Does Shape Affect the Tension in Strings Suspended in Water?

[cy19861126]

Homework Statement

Two objects of the same mass and volume but different shape are suspended from strings in a tank of water as shown. Is there more tension force on the string by object A or B? Link to the picture can be found at http://students.washington.edu/cy1126/Buoyancy.JPG

Homework Equations

P = pgh, where p = density
F = PA
P = pghA
B = pgh1A1 - pgh2A2

The Attempt at a Solution

I think that object A is more buoyant than object B because object A has a greater difference of depth than object B therefore contributing to a greater buoyancy. For object B, although the force on top of it is greater due to larger area, the "difference" of area is almost the same as object A. I am not sure about my reasoning here. Can someone check my answer for me as well as giving me some clue if I am getting the wrong concept

 

[berkeman]

Well, at first glance, I'd think that the two bouyancies would be the same, since the density of the water does not change (with this small depth difference), so both objects displace the same mass of water, and hence get the same amount of lift.

Then I through about what makes the lift -- it's the pressure differential on the top surface versus the bottom surface. The side-pressure components don't contribute to the lift. So for two cylinders of different diameters and heights (but same mass), what can you say about the pressures and forces on the tops and bottoms, and what does that tell you about their comparative bouyancies?

And then finally, check your answer against this specific example where the shapes are stepped (cylinders or boxes -- it doesn't matter). Account for all the vertical forces on the various edges, and tell us if the bouyancies are the same or not.

 

[cy19861126]

Well, at first glance, I'd think that the two bouyancies would be the same, since the density of the water does not change (with this small depth difference), so both objects displace the same mass of water, and hence get the same amount of lift.

Then I through about what makes the lift -- it's the pressure differential on the top surface versus the bottom surface. The side-pressure components don't contribute to the lift. So for two cylinders of different diameters and heights (but same mass), what can you say about the pressures and forces on the tops and bottoms, and what does that tell you about their comparative bouyancies?

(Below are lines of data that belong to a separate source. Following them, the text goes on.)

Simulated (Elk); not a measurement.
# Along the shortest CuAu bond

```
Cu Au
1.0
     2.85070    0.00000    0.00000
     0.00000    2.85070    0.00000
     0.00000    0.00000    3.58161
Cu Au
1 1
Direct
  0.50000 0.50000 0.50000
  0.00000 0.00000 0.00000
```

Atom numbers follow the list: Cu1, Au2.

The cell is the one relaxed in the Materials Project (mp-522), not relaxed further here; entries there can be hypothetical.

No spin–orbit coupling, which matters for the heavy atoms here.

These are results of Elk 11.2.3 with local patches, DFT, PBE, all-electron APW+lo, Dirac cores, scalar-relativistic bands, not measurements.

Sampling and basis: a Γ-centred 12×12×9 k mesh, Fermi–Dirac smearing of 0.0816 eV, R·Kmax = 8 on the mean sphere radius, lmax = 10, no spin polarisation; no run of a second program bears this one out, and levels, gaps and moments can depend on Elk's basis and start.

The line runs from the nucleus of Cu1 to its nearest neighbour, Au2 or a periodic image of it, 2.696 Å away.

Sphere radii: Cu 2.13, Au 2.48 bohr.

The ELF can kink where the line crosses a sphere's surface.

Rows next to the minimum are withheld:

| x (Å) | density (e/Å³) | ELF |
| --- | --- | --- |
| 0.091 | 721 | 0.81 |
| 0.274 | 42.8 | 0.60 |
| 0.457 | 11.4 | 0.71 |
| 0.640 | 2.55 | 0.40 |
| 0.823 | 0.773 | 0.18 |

And then finally, check your answer against this specific example where the shapes are stepped (cylinders or boxes -- it doesn't matter). Account for all the vertical forces on the various edges, and tell us if the bouyancies are the same or not.

oh, I see now, it took me a while to think about it until you told me to draw boxes. So just to verify if my thinking is correct. Although object A has a greater depth difference, the pressure exerted on the vertical surface is less than that of object B because it has a smaller surface area. On the other hand, although there are more pressure exerting on object B because of its large surface area, it has a smaller depth difference. Therefore, essentially, the two buoyancies are the same? Sorry, it is really hard to word this, but I think I get the concept. Can you check if there's any flaw in my thinking? Thanks

 

[cy19861126]

C'mon I need the help~~

 

[berkeman]

I believe that you have the right idea. If it were me, I'd put some numbers in for some real objects -- especially the ones shown in the diagram. Just to convince myself that I was correct...